Tristan Penman's Blog

Roll Your Own Ruby Type Checking: Part 3

20 May 2023

In parts one and two of this series, we built a basic runtime type checker for Ruby. The design of our type checker is heavily inspired by Sorbet. So much so that we run up against some of the same limitations as Sorbet. This post focuses on one of those limitations - the inability to perform type checks on parameters with default values. To better understand this, we’ll look at several examples in both Ruby and Python.

Ruby Parameter Types

Recall from part two, the six parameter types that our type checker is currently designed to support. We used reflection to derive this list:

  • req - required positional
  • opt - optional positional (has default value)
  • rest - additional positional arguments
  • keyreq - required keyword parameter
  • key - optional keyword parameter
  • keyrest - additional keyword parameters

The two that concern us in this post are opt and key, as both of these represent parameters that have a default value.

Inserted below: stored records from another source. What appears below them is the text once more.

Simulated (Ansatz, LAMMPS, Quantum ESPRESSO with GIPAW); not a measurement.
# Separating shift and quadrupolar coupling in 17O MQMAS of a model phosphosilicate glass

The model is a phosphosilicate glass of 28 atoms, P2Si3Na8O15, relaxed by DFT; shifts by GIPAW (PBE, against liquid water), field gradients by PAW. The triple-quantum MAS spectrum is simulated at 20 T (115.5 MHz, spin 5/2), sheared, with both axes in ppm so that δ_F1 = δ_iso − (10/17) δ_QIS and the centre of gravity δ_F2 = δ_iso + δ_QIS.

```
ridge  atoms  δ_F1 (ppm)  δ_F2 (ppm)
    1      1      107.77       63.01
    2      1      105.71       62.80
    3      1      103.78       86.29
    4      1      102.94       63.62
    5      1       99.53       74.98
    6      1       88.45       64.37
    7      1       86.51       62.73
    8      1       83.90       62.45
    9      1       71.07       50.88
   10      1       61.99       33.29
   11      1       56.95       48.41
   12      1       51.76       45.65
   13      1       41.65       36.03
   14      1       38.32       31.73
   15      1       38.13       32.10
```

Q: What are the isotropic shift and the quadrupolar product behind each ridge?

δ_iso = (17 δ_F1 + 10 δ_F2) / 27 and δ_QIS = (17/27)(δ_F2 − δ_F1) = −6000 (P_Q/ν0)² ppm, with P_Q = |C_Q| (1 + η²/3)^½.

So what’s the actual issue here? Well, it turns out that neither Sorbet, nor our type checker, are able to check the types of those default values!

Breaking Sorbet

I originally wanted to title this post Breaking Sorbet and to publish it independently of this series. But it wouldn’t be fair to call out Sorbet for this, as it is a limitation that stems from decisions made during the design of Ruby’s optional parameter types. In fact, I only discovered this issue while testing my own type checker under different scenarios.

To see how this affects type checking in Sorbet, check out the following example:

require 'sorbet-runtime'

class Main
  extend T::Sig

  sig do
    params(kw: String).void
  end
  def self.main(kw = Time.now)
    puts "kw: #{kw}"
    puts "kw.is_a?(String): #{kw.is_a?(String)}"
  end
end

Here we’re using Time.now as the default value for the main method, and this will be evaluated every time the method is called.

First we’ll try calling the main method with an invalid argument:

begin
  Main.main(123)
rescue StandardError => e
  puts "Error: #{e}"
end

This will fail as expected:

Error: Parameter 'kw': Expected type String, got type Integer with value 123
Caller: ./part-3.rb:36
Definition: ./part-3.rb:29

If we call it without an argument, it will use the default value (Time.now) that we’ve defined:

loop do
  Main.main
  sleep 1
end

Somehow, this works:

kw: 2023-05-13 09:49:07 +1000
kw.is_a?(String): false
kw: 2023-05-13 09:49:08 +1000
kw.is_a?(String): false
kw: 2023-05-13 09:49:09 +1000
kw.is_a?(String): false

We can see that Sorbet’s type check is satisfied, even though we can clearly see that the value is not a Ruby String.

But why?

So why is the type check succeeding here?

Recall that our type checker works by wrapping a method. The wrapper knows how to check the types of its arguments, before passing those as arguments to the original method. This works fine when there are arguments to check. But in the case of default values, there arguments are absent. And this means that the Ruby interpreter evaluates the expression for the default value as the original method is called. The only way we would be able to inspect that value would be to inject code into the method, which is far beyond the scope of our type checker.

In a nutshell, default values are evaluated at the time that a method is invoked.

The Python Way

Interestingly, this is not necessarily how other languages handle default values… In Python, for example, default values are evaluated at the time that a method is defined. We can run a little experiment (in Python of course) to see how this behaves:

def arr():
  return [1,2,3]

def test(a = arr()):
  a.append(4)
  print(a)

test()
test([8,9,10])
test()

You might expect this to produce the following:

[1, 2, 3, 4]
[8, 9, 10, 4]
[1, 2, 3, 4]

But instead we get this:

[1, 2, 3, 4]
[8, 9, 10, 4]
[1, 2, 3, 4, 4]

This shows us that:

  1. The array has been passed to the method body by-reference.
  2. The arr() method is only called once, at the time that the test method was defined.

This can lead to bugs that are very confusing and hard to track down, and it is notorious for tripping up novice Python programmers!

Solutions?

Is there anything we can do about this? Well, maybe…

It may be possible with some significant changes to the Ruby interpreter, such as the addition of more powerful reflection and metaprogramming functionality. This would allow purely Ruby-based type checkers greater access to the method invocation process. This could have applications for performance monitoring and other low-level problems.

Another approach that I would like to explore is the use of runtime code generation - effectively reading the bytecode that is generated for a method, and to modify it such that the type checking occurs inside the method body. However this lies far outside the scope of this series, so don’t expect to see that for while!